None of this is new; we have raised many of the concerns before. One by one by one, women tell their stories of life, and death, inside Yarl’s Wood, and, after a momentary shuffle, Yarl’s Wood remains. A year ago today, in response to the abuse rained upon Nigerian lesbian, feminist, asylum seeker Aderonke Apata, we wrote, “End the United Kingdom’s current witch-hunt against African lesbians, against African women asylum seekers, against African women generally. Shut down Yarl’s Wood. Don’t delay, don’t pretend it’s complicated. It’s not. The `conditions in there are very bad.’ Every day Yarl’s Wood is open, women living trauma are forced to engage with their past traumas wrapped into new ones, with the pain intensifying by the second. Every day Yarl’s Wood is open, women who sought help are exploited and then exploited again more intensively. It’s not complicated. Shut down Yarl’s Wood, because it’s bad and wrong, and every day it’s open, we are steeped deeper and deeper into guilt and shame. All of us are. Shut down Yarl’s Wood. Do it today.”
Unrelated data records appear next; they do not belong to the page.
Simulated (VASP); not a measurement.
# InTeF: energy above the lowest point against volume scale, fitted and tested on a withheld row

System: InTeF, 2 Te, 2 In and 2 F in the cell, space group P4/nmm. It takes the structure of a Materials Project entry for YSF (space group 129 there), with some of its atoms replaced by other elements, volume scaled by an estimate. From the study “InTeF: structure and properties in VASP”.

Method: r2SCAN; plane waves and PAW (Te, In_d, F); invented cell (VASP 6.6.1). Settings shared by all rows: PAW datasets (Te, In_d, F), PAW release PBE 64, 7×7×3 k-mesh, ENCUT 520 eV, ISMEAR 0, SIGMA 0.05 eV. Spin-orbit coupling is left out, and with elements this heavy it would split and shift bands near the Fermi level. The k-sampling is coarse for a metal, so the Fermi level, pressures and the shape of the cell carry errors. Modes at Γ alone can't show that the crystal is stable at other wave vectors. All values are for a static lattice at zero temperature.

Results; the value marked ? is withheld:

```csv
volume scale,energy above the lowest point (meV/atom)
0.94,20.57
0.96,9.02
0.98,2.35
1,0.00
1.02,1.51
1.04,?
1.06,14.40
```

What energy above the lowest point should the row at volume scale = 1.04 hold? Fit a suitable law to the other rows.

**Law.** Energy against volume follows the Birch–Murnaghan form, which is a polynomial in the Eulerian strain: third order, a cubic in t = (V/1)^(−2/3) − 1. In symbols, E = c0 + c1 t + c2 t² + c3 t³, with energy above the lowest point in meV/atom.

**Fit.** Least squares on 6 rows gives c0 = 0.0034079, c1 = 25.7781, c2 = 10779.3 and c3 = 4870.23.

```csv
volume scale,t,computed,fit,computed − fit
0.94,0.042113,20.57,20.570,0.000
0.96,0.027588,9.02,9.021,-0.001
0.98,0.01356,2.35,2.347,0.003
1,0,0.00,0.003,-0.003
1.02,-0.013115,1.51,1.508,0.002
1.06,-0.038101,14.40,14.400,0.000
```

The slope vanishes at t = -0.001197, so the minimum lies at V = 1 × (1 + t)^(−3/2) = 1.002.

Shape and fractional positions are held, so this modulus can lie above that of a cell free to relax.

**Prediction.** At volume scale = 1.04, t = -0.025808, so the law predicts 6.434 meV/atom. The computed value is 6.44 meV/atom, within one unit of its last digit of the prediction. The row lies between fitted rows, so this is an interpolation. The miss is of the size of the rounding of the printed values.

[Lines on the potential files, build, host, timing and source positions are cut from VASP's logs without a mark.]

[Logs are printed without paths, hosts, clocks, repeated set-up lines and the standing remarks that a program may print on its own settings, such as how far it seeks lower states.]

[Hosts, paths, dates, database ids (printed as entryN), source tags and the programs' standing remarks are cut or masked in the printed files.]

365 days later, the protest numbers grow, and Yarl’s Wood stands, solid as ever.

Yarl’s Wood is part of the global economy of miserable efficiencies, in which women who seek haven are criminalized and then forced to pay for “the troubles” they have caused. From fast track in the UK to rocket dockets in the USA, time is money. The assembly line of rejected women, and children, asylum seekers, overwhelmingly racially and ethnically identified, must continually accelerate. No time for health care. These women can’t afford that, anyway. No time to hire adequate staff. These women can’t afford to pay for proper staff. Why are women seeking asylum put in prison? Because these women can’t afford to live here. That’s the law.

 

(Photo Credit: Sally Hayden / VICE News)

Sacrificing women asylum seekers on the altar of speed and convenience

Since 2003, those seeking asylum who come to the United Kingdom are greeted with what the State delicately refers to as the Detained Fast-Track Asylum System, or DFT. The only thing systematic in DFT is violence, and in particular violence against women. Two weeks ago, the High Court found the system unlawful and should be ended immediately. The State replied that stopping the system would be “inconvenient”, and the high court agreed, granting a stay on the order. Detention Action appealed the delay, and last Friday, the Court of Appeals agreed with them, meaning the system has to close down. The Home Office is in chaos.

The State loves throwing asylum seekers behind bars. In 2013, the latest figures available show 4,286 asylum seekers locked up, via DFT, in Yarl’s Wood, Colnbrook or Harmondsworth. 4,286 human beings seeking help and haven end up in cages. In 2012, Detained Fast Track sent 2,477 asylum seekers to Yarl’s Wood, Colnbrook and Harmondsworth. That’s an increase of 73% in one year. Cruelty and inhumanity are a growth industry.

This is the third time Detained Fast Track has been found unlawful. As Detention Action noted, “The High Court first ruled in July 2014 that the operation of the Detained Fast Track was at the time unlawful. Then, on 16th December 2014 the Court of Appeal found that the detention of asylum seekers who were not at risk of absconding whilst their appeals are pending was unlawful. Yet still the Fast Track continues.”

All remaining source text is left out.